[OSM-talk] Getting postal workers to do the leg (wheel) work

Andrew Findlay andrew at findlay.org
Fri Oct 13 11:22:57 BST 2006


On Fri, Oct 13, 2006 at 12:00:19PM +0200, Joerg Ostertag (OSM Munich/Germany) wrote:

> Lets assume the postman is willing to accept publishing the tracks under 
> CC-SA-BY licence. 
> But:
>  - do we have to ask his employer if he accepts to have all 
>    the routes published his employee are taking.
>  - And one more question about privacy concerns of his clients.
>    Do we have to ask all clients if they want to have published when 
>    and where they received a parcle?

I think the privacy thing could be addressed by a bit of data
processing. Given that it is much easier to hide in a crowd than in
an empty space, something like this:

1)	Merge data from several sources before uploading to the
	database. The more sources the better. They should either be
	uploaded together under one ID, or randomly spread across a
	lot of ordinary-looking IDs known only to the anonymiser.

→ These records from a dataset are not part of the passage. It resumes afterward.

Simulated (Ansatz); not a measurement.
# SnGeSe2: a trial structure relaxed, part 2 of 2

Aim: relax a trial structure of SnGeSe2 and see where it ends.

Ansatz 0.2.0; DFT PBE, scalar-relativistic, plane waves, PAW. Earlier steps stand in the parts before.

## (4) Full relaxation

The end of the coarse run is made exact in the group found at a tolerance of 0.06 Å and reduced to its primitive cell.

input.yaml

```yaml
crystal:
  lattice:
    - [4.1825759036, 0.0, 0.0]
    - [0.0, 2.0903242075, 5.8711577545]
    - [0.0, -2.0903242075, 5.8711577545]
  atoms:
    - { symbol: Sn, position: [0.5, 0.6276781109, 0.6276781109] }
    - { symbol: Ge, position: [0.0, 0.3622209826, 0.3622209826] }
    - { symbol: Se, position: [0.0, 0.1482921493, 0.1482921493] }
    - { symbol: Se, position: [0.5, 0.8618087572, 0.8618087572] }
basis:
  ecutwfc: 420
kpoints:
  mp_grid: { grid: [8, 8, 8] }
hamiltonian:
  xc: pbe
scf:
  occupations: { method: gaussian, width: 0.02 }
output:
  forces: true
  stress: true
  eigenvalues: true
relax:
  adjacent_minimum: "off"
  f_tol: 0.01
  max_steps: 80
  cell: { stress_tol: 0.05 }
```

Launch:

2)	Apply a time offset to each collected track so that it is
	harder to work out when it was made. This should be randomly
	chosen from a range of a year or so, with a bias towards
	daylight hours.
	Also apply some 'fuzz' to the timing of individual points -
	not enough to make them appear out of sequence, but enough to
	make it harder to work out where the vehicle stopped and
	where it exceeded the speed limit :-)

None of this protects against a determined analyst of course, but it
might be enough to make people a little happier.